In the months since I’ve been preaching regularly, I’ve realized how much more easily I feel convicted. It’s one thing to read scriptures about the dire importance of loving God and neighbor and failing to do so; its another thing to passionately encourage your congregation to love God and neighbor and turn around and treat one of God’s children unlovingly.

My friend Stacey, who is a pastor in the Reformed Christian Church, recently wrote about her struggles with aligning her walk with her talk. After delivering a fervent message on forgiveness, she found herself in a situation that tested her own ability to forgive. She wrote, “I don't want to be forgiving. I don't want to care about reconciliation. What I want is to… at the very least, bid someone a fond "Don't let the door hit you on the way out." I want to get all righteously indignant and engage in some good old fashioned smiting. I want to lay out point by point exactly what was done wrong, in the least gracious way possible, and call it "church discipline."

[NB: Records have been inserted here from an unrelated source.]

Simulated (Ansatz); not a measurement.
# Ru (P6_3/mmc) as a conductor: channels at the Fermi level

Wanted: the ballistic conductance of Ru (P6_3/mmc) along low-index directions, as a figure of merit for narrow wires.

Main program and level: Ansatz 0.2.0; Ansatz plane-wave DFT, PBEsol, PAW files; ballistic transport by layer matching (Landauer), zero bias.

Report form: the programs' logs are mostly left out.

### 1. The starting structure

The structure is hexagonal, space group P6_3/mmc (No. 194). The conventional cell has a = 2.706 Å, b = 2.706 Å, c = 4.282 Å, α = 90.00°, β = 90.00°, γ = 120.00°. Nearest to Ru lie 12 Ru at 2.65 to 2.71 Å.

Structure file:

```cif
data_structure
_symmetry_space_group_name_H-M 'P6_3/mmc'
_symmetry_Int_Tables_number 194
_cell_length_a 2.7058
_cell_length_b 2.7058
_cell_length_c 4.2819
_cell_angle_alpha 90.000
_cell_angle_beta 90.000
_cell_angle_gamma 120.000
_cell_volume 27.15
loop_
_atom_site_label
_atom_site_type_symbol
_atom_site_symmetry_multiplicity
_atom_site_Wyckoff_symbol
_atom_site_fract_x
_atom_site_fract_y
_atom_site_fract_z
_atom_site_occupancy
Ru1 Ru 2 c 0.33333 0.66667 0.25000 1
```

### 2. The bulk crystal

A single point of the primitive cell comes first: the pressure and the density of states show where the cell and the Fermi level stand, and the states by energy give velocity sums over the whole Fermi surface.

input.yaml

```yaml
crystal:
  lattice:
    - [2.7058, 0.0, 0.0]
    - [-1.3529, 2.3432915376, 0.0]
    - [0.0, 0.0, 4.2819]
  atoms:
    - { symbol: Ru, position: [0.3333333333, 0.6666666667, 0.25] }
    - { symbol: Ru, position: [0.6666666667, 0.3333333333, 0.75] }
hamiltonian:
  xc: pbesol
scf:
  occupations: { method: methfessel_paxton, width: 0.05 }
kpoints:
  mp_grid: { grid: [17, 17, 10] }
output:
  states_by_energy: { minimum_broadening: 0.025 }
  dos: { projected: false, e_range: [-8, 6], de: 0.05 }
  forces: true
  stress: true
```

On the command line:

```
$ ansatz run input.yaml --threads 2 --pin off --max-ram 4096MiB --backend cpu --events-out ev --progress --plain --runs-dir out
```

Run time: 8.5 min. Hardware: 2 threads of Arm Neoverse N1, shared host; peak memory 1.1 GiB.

Yes, I have a bit of a temper.
Sigh. Remember sermon. "Forgiveness is a better way, God's way." What was I thinking? Why do I emphasize the compassionate, loving aspects of God? If I had talked about judgment, at least I'd have an excuse...

It sounded so nice when I was saying it to someone else. I don't really even want to try to work toward forgivenss right now. But here comes that nasty, sneaky, little poking feeling of God saying, "You know, if you're going to get into a pulpit and tell people this is the best way, perhaps you ought to at least make a good faith effort yourself."

Rev. Stacey ended her recap of her internal argument by declaring that she has got to start preaching about smiting.

I can relate to Rev. Stacey’s struggle. One of the issues I struggle with is the dissonance between my ideals and my actions regarding consumerism. I could preach a fiery message about the spiritual vacuum of overconsumption. I could sound like a good old fashioned hellfire and damnation preacher, pounding on the pulpit as I condemn the culture of buying much more than we need, of allowing material goods to eat up large portions of our incomes, of failing to give generously on account of enormous credit card debt. And then I’d go home to the Sunday paper and make a beeline for the Target advertisement, forgetting my high-minded values as soon as I see the new designer series. Consumerism may break my heart, but it continues to break my pocketbook.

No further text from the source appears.